Linked in

A few posts ago, I discussed the importance of SEO in making articles, blogs, etc more discoverable on the web. But there’s also an equally, if not more, valuable tool: links.

Whereas SEO is the kid who shouts to get attention, links are the popular kid who everyone wants to be friends with. And the more people linking to your blog, then the more networks you are a part of and the more traffic that will come your way.

As Jeff Jarvis has explained, “Links are the currency of the new media economy.

“Online, content is valueless if no one sees it: content that isn’t linked is the tree that fell in the forest no one heard (or turned into print).”

Links are the new currency, and seeing as actual currency doesn’t seem to hold any weight online these days (see the New York Times’ failure to make money from charging people to access its content – people simply won’t pay when they can get news for free), links are the main lingua franca.

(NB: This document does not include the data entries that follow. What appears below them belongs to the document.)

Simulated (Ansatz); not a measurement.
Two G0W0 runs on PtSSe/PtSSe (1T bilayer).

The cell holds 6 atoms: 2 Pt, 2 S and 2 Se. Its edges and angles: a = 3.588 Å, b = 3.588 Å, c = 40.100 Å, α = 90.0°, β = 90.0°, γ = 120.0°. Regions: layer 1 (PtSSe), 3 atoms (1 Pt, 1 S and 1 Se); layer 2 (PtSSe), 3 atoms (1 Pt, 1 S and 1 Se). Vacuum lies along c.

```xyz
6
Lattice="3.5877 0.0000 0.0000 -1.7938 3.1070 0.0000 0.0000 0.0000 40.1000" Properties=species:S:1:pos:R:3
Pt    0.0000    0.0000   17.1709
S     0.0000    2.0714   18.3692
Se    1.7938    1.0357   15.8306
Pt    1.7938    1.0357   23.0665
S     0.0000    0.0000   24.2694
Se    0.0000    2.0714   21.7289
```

Since the blogosphere took off, the link network has exploded and as you can see from the diagram below showing the vast number of links that now exist, conversations are pinging all over the globe. The challenge for newspapers is how to get people linking to them and tap into the conversation.

As Adam Tinworth said, some newspapers and magazines have isolated themselves from the link network by only allowing subscribers access to their content. The vast number of internet users dwarfs the number of subscribers, and publications are losing out by not tapping into the online conversation. By making content more accessible and having people link to them, they are driving traffic towards their content, thereby bumping up their advertising revenue.

This is exactly the lesson the New York Times learnt to its cost. As Jeff Jarvis commented in the Guardian, by putting content behind a pay barrier, “It took the paper’s best-known writers out of the conversation and reduced their influence worldwide. Worse, it diluted the paper’s Googlejuice by shutting off search and bloggers’ links to much of its content.” No one was linking to any of the articles because they weren’t freely available.

But on the other hand, abolishing subscription-only content is closing off a source of revenue when money is so crucial in these hard times. Where else is the money going to come from? Advertising? As Carolyn McCall said at the Society of Editors Conference in Bristol last weekend, 20 per cent of advertising is shared by all media companies in the UK, compared with Google, who takes 40 per cent alone. And as all the media platforms are fighting over advertising, that doesn’t leave a lot to go round.

So how else can the media make money out of the internet? This is the multi-million dollar question right now, and if I had the answer, I would probably be sitting in a plush penthouse office somewhere…

For now, though, media outlets should focus on getting their content as widely read as possible. Users now only arrive at a destination either through it coming up in search (SEO) or because someone has recommended it to them (links), and these are two of the most powerful tools in which media companies can generate readership.

A final quote from Jeff Jarvis: “We in media must open ourselves to the public in every way possible. Tearing down walls – pay, registration, archive, or just obtuse navigation – is only the start of it.”

Forget stocks and shares, it’s time to start investing in links.